Government changes are "detrimental" to public sector
- Published
A Cornwall Council trading standards officer said taking strike action was "one of the most difficult professional decisions I've had to make".
Sharon Foster, from Camborne, is one of the public sector workers striking over planned changes to pay and pensions.
Ms Foster, who is also a member of the authority's pension fund committee, said "there should be good pensions for all".
Unions claim the changes would mean people working longer, paying more and receiving less when they retire.
The industrial action resulted in the closure, or partial closure, of 177 of the county's 274 schools.
Ms Foster said: "There comes a time when the government needs to listen, and this may be that time.
'Bankers' failings'
"We can't sit back and let them do this to us.
"The government is planning to change our pension scheme which was only reorganised in 2008 and at that time it was thought to be sustainable and and fair and affordable."
Ms Foster said the government wanted them "to pay up to double our current contributions, to work for longer, and to get less money at the end of it".
She added: "You don't tear up good pensions, you make bad pensions better."

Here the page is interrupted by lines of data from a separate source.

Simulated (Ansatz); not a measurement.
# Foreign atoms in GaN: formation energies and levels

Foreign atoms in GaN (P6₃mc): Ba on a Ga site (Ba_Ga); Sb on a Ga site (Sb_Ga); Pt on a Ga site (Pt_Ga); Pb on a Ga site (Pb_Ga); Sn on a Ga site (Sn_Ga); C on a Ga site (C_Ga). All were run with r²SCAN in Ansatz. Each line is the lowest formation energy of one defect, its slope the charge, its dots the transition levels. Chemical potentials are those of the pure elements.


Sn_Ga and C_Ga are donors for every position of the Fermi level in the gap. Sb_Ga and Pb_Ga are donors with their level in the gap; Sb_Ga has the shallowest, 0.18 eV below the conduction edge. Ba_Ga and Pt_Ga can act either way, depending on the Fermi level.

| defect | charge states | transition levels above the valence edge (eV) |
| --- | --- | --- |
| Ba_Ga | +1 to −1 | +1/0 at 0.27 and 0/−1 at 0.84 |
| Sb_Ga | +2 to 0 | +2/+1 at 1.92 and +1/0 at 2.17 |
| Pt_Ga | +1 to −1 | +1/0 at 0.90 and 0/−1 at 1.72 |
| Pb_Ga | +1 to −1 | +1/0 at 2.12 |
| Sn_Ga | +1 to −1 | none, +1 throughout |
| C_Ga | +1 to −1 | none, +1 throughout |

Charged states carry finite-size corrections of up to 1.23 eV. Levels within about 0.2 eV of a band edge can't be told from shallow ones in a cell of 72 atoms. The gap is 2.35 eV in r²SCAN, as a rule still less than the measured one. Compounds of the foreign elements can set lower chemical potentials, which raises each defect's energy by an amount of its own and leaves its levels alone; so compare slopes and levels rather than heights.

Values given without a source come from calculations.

"The average occupational pension is actually £9,000 a year, the average public service pension is £7,800 a year, but the average in local government is a lot less that that, it's about £4,000 a year."
Ms Foster said that if the government did not want to "take the money out to give to the bankers to make up for the bankers' failings", the economy could afford to keep this type of pension going.
"There's enough money in the local government pension scheme that if nobody made any contributions for the next 20 years this would still be enough money to pay out," she claimed.
The government said the strikes would "achieve nothing" and has called on the unions to continue negotiations.